What’s good about them? They’re ideal for owners looking for a big dog. They do well in apartments as they don’t tend to bark a lot and are just giant lap dogs.
What’s not so good? Although they do well in apartments, the Great Dane is a dog breed, better suited to larger apartments due to their size.
If you’re looking for an apartment dog, that’s also a great guard dog then meet the Great Dane! These doggos are incredibly smart, loving, and loyal. Despite they’re a large size, Great Danes actually do quite well in apartments. This is probably because most Great Danes are easy-going puppers!
What’s good about them? They’re quite portable (small puppers), friendly, low-maintenance, and do not require a lot of exercises
What’s not so good? They can be quite bossy and naughty
Apartment lovers classic! The Chihuahua is perhaps is one of the best apartment dogs to have. These little pups are not only small in size, but they’re also easy to maintain. Chihuahuas don’t require a lot of excercise—a short walk will do just fine! On top of all that, they can be quite easy to travel because of their little size.
What’s good about them? low exercise needs, low shedding, couch potato
What’s not so good? They aren’t attention seekers, so they’re not suited to someone looking for a clingy companion
Now, you may be wondering—why on earth is the Greyhound on our list of best apartment dogs? Well, contrary to popular belief, Greyhounds actually make quite laid back apartment dogs. Despite their size, Greyhounds need minimal excercise—they’d be happy with a few sprints around the dog park. Apart from that, Greyhounds are low shedding, couch potatoes who’d probably sleep the whole day while you’re at work.
What’s good about them? gentle. giant-sized, and low maintenance
What’s not so good? You’ll need to clean in between their wrinkles and folds on a regular basis, their size can be quite intimidating
Not a fan of small dogs?
Then maybe the Mastiff might be your pooch! The Mastiff dog breed has become iconically known for their large size, wrinkly faces, and couch potato demeanor.
These giant-sized dog breeds make the perfect pet for those looking for an easy going big dog. They’re ideal for people who live in large apartments with elevators!
What’s good about them? They’re super cute, low-maintenance, and love to cuddle!
What’s not so good? Beagles love to howl and bark, so apartment dwellers be warned!

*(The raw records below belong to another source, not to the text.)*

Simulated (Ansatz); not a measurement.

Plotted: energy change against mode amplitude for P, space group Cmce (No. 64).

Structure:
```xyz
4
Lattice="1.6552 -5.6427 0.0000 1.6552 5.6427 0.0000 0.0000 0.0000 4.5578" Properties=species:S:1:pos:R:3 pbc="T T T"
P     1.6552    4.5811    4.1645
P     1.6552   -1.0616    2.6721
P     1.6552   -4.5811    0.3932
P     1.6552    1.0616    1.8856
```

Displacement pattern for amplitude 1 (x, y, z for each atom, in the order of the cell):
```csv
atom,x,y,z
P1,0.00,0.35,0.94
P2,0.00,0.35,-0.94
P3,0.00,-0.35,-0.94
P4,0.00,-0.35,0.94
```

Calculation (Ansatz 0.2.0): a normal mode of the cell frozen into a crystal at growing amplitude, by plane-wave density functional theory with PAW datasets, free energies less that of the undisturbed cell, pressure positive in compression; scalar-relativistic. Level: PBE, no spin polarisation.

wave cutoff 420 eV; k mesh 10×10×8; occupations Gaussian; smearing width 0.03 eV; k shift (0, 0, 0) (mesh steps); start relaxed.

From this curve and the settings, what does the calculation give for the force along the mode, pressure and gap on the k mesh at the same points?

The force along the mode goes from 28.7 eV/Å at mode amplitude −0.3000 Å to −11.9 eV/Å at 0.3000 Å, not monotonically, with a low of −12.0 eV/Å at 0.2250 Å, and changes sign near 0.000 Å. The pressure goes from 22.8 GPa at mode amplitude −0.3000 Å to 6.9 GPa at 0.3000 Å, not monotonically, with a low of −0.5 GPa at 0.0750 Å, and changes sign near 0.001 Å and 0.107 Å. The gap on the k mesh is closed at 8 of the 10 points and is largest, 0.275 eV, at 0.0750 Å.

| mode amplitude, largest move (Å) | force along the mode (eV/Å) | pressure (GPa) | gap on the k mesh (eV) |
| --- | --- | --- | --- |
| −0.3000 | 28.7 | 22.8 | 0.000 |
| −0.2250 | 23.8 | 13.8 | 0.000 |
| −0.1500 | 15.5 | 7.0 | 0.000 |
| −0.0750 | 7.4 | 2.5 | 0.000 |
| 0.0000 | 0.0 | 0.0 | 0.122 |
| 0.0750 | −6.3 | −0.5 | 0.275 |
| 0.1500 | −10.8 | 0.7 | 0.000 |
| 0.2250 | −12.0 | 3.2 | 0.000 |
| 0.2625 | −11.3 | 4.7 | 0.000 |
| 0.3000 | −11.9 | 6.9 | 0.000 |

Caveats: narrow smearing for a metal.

A pooch that follows their nose! The Beagle is a quirky, smart little dog that’s perfect for any household. These little guys love to spend time with their owners, so expect a lot of cuddling!
Beagles need a lot of mental and physical stimulation, so make sure you take your Beagle to a dog park or for long walks.
What’s good about them? They’re low-energy dogs that would be quite pleased to go on a short walk!
What’s not so good? They’re stubborn behavior and tendency to do as they please, makes them difficult to handle. As such these dogs are not recommended for first-time dog owners.
If you’re looking for an easy going pooch then look no further! The Basset Hound is a medium-sized dog breed that can weight anywhere from 40 to 65 lbs.
These dogs are well-known for their laid-back persona and stubborn attitudes. But, don’t let this full you!
The Basset Hound is an incredibly intelligent dog, that knows how to get their owners attention.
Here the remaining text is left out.